### Holdout Cell Sizes - You Are Likely To Disagree With Me - Again!

Can I let you in on a little secret?

I once worked with a company that executed a lot of mail/holdout tests in direct mail / catalogs. A funny thing happened at this company. First, a ton of Executives didn't like testing, so they told the statistical guru that he couldn't choose more than 10,000 customers for a holdout group. Second, there was a lot of variance in the mail/holdout groups ... customers could spend \$25 or \$0 or \$1,250.

The statistical guru was caught between opposing sides of a cliff wall. The statistical guru should have stopped executing tests altogether given the bind he was in.

He moved forward anyway.

Because of the small holdout segment, the statistical guru could not prove that the mailed segment outperformed the holdout segment. The guru concluded that there was no need to continue to mail the catalog or direct mail piece, since he couldn't statistically prove that it generated sales.

Had he been allowed to have 50,000 customers in his holdout segment, he would have proved that the mailing generated several million dollars of sales and a half-million in profit.

But he concluded that the mailing should be shut down.

This is what can happen if you let the data-driven crowd drive the car.

At Nordstrom, and this is way back in 2003, I instituted a rule ... we would make sure that our holdout groups would not be smaller than 50,000 customers ... and would be 10% of the mailed quantity where applicable. In other words, if we were mailing 2,000,000 customers, the holdout group would be 200,000.

Yes, 200,000.

Oh, I know, I can hear the vendor thought leadership (#vtl) crowd, screaming all the way from Chicago or New England, thousands of miles away. "He's an idiot!". "Don't listen to him." "You don't need a holdout group, our machine learning algorithms can figure out everything for you, please pay us \$100,000."

Take a moment, take a breath, and continue reading.

Because I had a large holdout group, I could learn more about the business than anybody competing with me. You like being smarter than everybody else in the industry, don't you?

I could measure item level performance in many cases. I knew if a top-selling item, AN ITEM, belonged in the catalog or not. If the top-selling item generated 1,000 units in the mailed group and 1,000 units in the holdout group, it was a top-selling item that had no place in the catalog. Yes, this happens. All the time!
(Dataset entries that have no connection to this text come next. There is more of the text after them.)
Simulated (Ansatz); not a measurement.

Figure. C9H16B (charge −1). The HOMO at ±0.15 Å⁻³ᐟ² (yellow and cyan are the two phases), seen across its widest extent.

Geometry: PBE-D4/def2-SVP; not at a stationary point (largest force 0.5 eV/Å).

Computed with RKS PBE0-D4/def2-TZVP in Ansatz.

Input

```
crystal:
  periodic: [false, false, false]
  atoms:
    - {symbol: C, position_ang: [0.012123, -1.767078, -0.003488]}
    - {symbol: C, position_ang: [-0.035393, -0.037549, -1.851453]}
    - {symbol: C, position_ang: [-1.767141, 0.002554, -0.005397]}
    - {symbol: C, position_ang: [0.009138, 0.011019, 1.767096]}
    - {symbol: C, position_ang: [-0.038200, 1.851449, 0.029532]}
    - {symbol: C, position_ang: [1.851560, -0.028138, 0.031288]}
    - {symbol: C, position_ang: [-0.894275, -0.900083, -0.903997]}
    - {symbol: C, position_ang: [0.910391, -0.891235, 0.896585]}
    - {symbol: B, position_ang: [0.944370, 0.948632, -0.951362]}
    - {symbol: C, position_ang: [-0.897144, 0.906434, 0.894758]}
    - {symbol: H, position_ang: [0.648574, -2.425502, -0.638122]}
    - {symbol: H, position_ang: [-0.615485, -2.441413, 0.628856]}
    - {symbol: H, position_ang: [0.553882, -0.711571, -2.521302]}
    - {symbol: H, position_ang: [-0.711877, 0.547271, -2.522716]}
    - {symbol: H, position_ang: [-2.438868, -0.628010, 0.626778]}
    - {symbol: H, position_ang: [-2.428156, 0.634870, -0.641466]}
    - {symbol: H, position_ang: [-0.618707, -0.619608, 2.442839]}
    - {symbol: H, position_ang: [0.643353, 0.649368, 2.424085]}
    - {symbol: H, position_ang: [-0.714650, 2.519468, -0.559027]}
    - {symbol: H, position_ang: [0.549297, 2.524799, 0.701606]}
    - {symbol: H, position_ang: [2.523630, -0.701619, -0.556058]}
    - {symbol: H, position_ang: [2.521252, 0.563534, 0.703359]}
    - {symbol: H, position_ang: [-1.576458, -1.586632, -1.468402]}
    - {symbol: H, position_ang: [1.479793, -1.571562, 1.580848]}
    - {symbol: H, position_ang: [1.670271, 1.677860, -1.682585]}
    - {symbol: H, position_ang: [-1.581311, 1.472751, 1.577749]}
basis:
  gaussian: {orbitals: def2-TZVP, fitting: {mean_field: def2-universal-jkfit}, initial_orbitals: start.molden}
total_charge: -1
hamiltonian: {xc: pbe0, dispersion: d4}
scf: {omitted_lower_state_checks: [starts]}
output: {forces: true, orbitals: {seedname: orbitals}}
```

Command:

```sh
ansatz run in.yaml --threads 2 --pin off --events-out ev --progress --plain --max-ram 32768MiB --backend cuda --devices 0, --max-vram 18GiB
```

I could always measure category-level performance. I knew that 24 pages of Mens generated no incremental sales, that the Womens pages drove customers online/in-store to buy Mens. With this knowledge, we pulled Mens from subsequent mailings. Tell me how your machine learning algorithm could figure that out without appropriate tests in place?

I could measure sub-segments. I knew the incremental gain online, and in stores, for recent buyers, frequent buyers, lapsed buyers, customers who lived 77 miles from a store, customers who lived 7 miles from a store, customers who lived in Denver, customers who lived in Dover. Now, the sample sizes started to get small ... so when you have small sample sizes, you measure response (0, 1, 0, 0, 1) instead of measuring sales (0, \$184, 0, 0, \$396), greatly reducing variance. Got that?

Channel differences. You learn that catalogs have minimal/no impact on pure retail customers. You figure out other ways to build a relationship with retail shoppers. You learn that catalogs have marginal impact online. You learn that catalogs mean everything to rural customers. You learn what the organic percentage actually is. Do you know what your organic percentage is, by channel?

I had co-workers, Executives, who wanted my hide. One plucky Executive visited the Nordstrom Family, and told them that I was "breaking the rules". She asked the family to bring the hammer down on me.

We executed holdout groups for email marketing as well. Today, if I speak with 100 email marketers, 96 do not execute email marketing holdout groups. In other words, 96 out of 100 marketers truly have no idea what the incremental value of email marketing is. How could you ever know how much traffic email drove into a retail store without ample holdout groups? Be honest!

Catalogers do not like holdout tests. Catalogers like to mail stuff.

Email marketers almost universally detest holdout samples - heck, I've had email vendors tell my clients to stop working with me. I know I am on to something interesting and useful when vendors tell my clients that my clients should not work with me.

Executives do not like holdout tests ("how could you cost our business top-line sales, you idiot?").

Attribution experts should demand a healthy supply of holdout tests ... but for some reason, they don't always advocate the tests, trusting flawed models instead.

But you, you are smart, or you wouldn't be reading this. You know you need to be executing holdout tests. And you know you need to have large holdout cell sizes.

Without holdout tests, you're making countless ad investment mistakes.

Without large enough holdout panel cell sizes, you're also making ad investment mistakes.

Without large enough holdout panel cell sizes, you're not learning anything. Don't you want to learn? Don't you want to be smart? Don't you want to be an expert in your field? Don't you want to be eight steps ahead of professionals you compete against?

With appropriate holdout cell sizes, you have the knowledge necessary to push your business forward.

Ok, your turn. If you disagree, use the comments section to defend your case. Show math that defends your case.